Tony, How it happened in the HDTV world is the transmitting stations pay huge royalties for the IP. You do not see any CH3 adapters for HDTV. Separate royalties are required for video and sound and no provisions, for Amateur Radio experimentation using HDTV has been made.
Amateur Radio is a DIY, learn by doing hobby that also provide services to the public. We have no revenue stream to pay for equipment royalties.
D-Star Codec royalties are with in reach ($22.00 for a codec) and it is an open protocol. It has multipath and synchronization problems. Amateurs are currently experimenting with D-Star HB modem/controllers and radio equipment. As with D-Star home brewing will need to transition from individual to group efforts for new projects.
Satellites will play an increasing role in digital communications as multipath can be dealt with effectively using circular polarization and directive antennas. Most digital systems are not very multipath friendly.
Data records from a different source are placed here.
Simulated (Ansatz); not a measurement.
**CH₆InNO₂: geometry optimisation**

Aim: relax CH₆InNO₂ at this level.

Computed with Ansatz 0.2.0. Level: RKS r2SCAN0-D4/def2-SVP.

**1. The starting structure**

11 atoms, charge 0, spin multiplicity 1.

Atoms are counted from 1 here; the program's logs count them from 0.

Amateur Radio weak Signal work and contesting most likely will remain with the basic modulation systems. High Power density digital modulation signals do not work well when there are weak or multiple signals present.
The AM aircraft band is still with us. The digital world still has not given us a reliable system to allow for the hearing of a beat telling the A/C controller there is a weak station present as well as copy the stronger signal without asking the stronger signal for a repeat.
Art, KC6UQH -----Original Message----- From: amsat-bb-bounces@amsat.org [mailto:amsat-bb-bounces@amsat.org] On Behalf Of Tony Langdon Sent: Saturday, April 23, 2011 2:33 PM To: Gregg Wonderly; Gordon JC Pearce Cc: amsat-bb@amsat.org Subject: [amsat-bb] Re: Icom D-Star
At 01:42 AM 4/24/2011, Gregg Wonderly wrote:
In the end, digital compression of spectrum space is going to happen more
and
more. AM style broadcast is hugely inefficient even though it is painfully simple to do. I don't really believe that D-Star is the right choice for "everything" because it is single source. But, so is Microsoft windows,
There's no "one size fits all. D-STAR has its place, and being the new kid on the block, it's open to a lot of tinkering.
MacOS-X, and many other software based systems. If you are an FPGA programmer, perhaps you can build an FPGA based CODEC for amateur radio that would do voice compression etc. But in the end, you also have to have an transmitter with the appropriate bandwidth output to reduce the spectrum used.
Well, maybe one day someone will package something like Codec2 into a chip. That will be a good day for ham radio, BUT it'll never make D-STAR. Why? Because it's not in the spec and will break the existing installed hardware base. However, the future is likely to consist of "multimode" radios, which can handle multiple codecs and protocols, and which will be capable of having a yet unknown cocecs installed in the field. Also, eventually the DVSI patent will run out, just like the patent for SSB did many years ago.
The simple fact is that HAM radio emission standards (simple voice
modulated
with some simple emission standard) are now more than a century old. As
Not quite. CW certainly is, AM is around the century mark, I think SSB is a little over 80 years old from its first conception, and FM is 75 years old. :)
capable as they are, the abilities they present seem minimal to some. I think that there are great things about them because they do allow long distance communications which the HAM community regularly uses to support distant operations which provide aid to areas struck by natural disaster.
I think this is one area where ham radio will be increasingly important. Alongside the newer modes, it can also be a living "museum" where older modes can live on. The only mode that hasn't survived is spark gap Morse, because it's so spectrally inefficient it became illegal. So ham radio, while it still does advance the art also preserves the art as well, and both are important functions to me. If something happened that required falling back to older analog modes, there's a pool of experienced operators on hand, who know he quirks that the commercial world will forget.
But, we all have to understand that it costs money to do anything "new and different". People experimenting with stuff is great, but it minimizes who can participate if you have to "build it" or "pay a lot". That's just life in general. You can't participate in everything unless you have the resources to do that.
And there's experimentation. I don't have the background and resources to play at a low hardware or software level, but at a higher level, equivalent to "mashups" on the Internet I have played and still do.
In the US, any digital communications that is coded in some way only needs
to
have a publicly visible document detailing how it works for the FCC regulations to be met. Other places in the world may have different requirements and that's nothing new is it?
Requirements here are much the same as the US, somewhat more liberal when it comes to modulation and coding. Basically there are two things that matter. (1) Not to exceed the maximum necessary bandwidth (D-STAR fits on all bands except 2200m), and (2) The coding must not be for the purpose of "obscuring the meaning of the message". D-STAR certainly fits, because radios are readily available, and they don't need encryption keys.